If bonuses or penalties apply to a Save, apply them to the stat being tested, not the roll.

If you have active opposition to a task outside combat, both competitors Save, and the better margin of success / failure wins. PCs always win ties.

You have one more stat, Defence. It defaults to 0 and doesn't scale with level, but can be increased by class abilities and armour.

Skills

Like most GLOG variants, skills are binary - you either have a skill or you don't. If you have a skill, you are proficient in tasks related to it, meaning you can Save vs. Prowess for those tasks instead of whichever stat would normally apply. Skills also let you do simple tasks related to your skill automatically; if failing at a task would make you look incompetent at the skill, you can do it without a Save. Skills never apply directly to combat or to resisting harm.

Pain

Most types of bodily harm are represented as one or more points of Pain. Most attacks and hazards inflict one point of Pain if they hit; some might inflict more.

Whenever you suffer a point of Pain, choose something from the list below to wager...

  • An advantage you hold in combat - high ground, a flanking position, a barricade, etcetera.
  • A point of Grit or Ward (see below).
  • Your life.

... then Save vs. an appropriate stat (usually Fortitude for physical harm, but area-of-effect attacks target Reflex and direct mental assaults target Will, and as usual you can always substitute Luck). If you fail, you lose your wager.

Some particularly grievous sources of Pain have a Severity rating, which penalises Saves against them by that number.

Some kinds of attack might limit what you can wager. High ground is no use against psychic attacks, for example.

Grit and Ward

Grit represents a character's fighting spirit, defensive skill, and ability to avoid serious harm and shrug off lesser injuries. You start with zero maximum points of Grit. If you have maximum Grit, you can recover it by resting (see "Maintenance and Recovery", below).

Ward is similar to Grit, but supernatural in nature. It can resist many things that Grit can't, but doesn't usually come back on its own.

Combat

Group initiative. PCs and their allies go first, unless surprised or outmanoeuvred.

You can take two substantial actions in a round from the following list. You can't usually take the same action twice.

  • Move about 30'.
  • Attack.
  • Stunt.
  • Ready up to one item and/or stow up to one readied item.
  • Something else.

To attack, Save vs. an appropriate stat - if you're proficient in combat this will be Prowess, otherwise it's Fortitude for melee and Reflex for ranged. This Save is penalised by the target's Defence stat. If you succeed, you hit and the target suffers Pain; otherwise, you miss.

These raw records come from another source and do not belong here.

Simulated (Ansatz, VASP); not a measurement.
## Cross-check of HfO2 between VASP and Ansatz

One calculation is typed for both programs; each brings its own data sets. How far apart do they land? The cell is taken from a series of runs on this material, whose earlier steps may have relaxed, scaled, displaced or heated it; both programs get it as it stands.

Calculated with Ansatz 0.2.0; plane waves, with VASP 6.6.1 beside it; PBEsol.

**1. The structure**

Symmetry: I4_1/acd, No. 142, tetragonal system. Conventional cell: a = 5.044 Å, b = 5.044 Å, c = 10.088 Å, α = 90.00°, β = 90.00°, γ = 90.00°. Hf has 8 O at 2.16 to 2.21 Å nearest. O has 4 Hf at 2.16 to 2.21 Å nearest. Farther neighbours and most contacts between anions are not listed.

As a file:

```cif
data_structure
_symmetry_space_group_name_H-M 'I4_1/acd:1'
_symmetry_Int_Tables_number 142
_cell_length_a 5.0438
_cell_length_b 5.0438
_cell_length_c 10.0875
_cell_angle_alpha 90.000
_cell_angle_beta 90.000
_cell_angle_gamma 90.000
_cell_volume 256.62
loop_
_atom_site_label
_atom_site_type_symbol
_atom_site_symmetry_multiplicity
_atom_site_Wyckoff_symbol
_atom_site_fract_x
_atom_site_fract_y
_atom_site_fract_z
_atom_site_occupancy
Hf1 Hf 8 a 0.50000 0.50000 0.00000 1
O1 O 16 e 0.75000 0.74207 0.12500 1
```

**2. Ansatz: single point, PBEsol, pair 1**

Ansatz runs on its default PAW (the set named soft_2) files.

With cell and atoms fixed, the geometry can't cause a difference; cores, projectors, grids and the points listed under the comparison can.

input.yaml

To stunt, declare what you're trying to do (knock down an opponent, trip them, disarm them, etcetera), then Save vs. an appropriate stat, usually Fortitude or Reflex. (Being proficient in combat will not make you proficient in manoeuvres by default, though you may be proficient in some types of manoeuvre through other means. Skills never apply.) This Save is penalised by the target's maximum Grit, as more seasoned fighters are wiser to such dirty tricks. If you succeed, you pull it off; otherwise, you fail, and likely put yourself in a worse position.

Encumbrance

You have a number of item slots equal to 4 plus your Fortitude. Bigger items may take up more slots; smaller ones like rations and waterskins can stack three to a slot, but only items of the same kind can stack. Only the top third of your inventory, rounded down, is accessible quickly (i.e. with an action in combat); the rest takes substantial time to sift through.

Maintenance and Recovery

Humans need the following three things to live reasonably well each day:

  • A skinful of potable water. 
  • Two meals.
  • Eight hours' sleep (which need not be consecutive) somewhere non-hostile.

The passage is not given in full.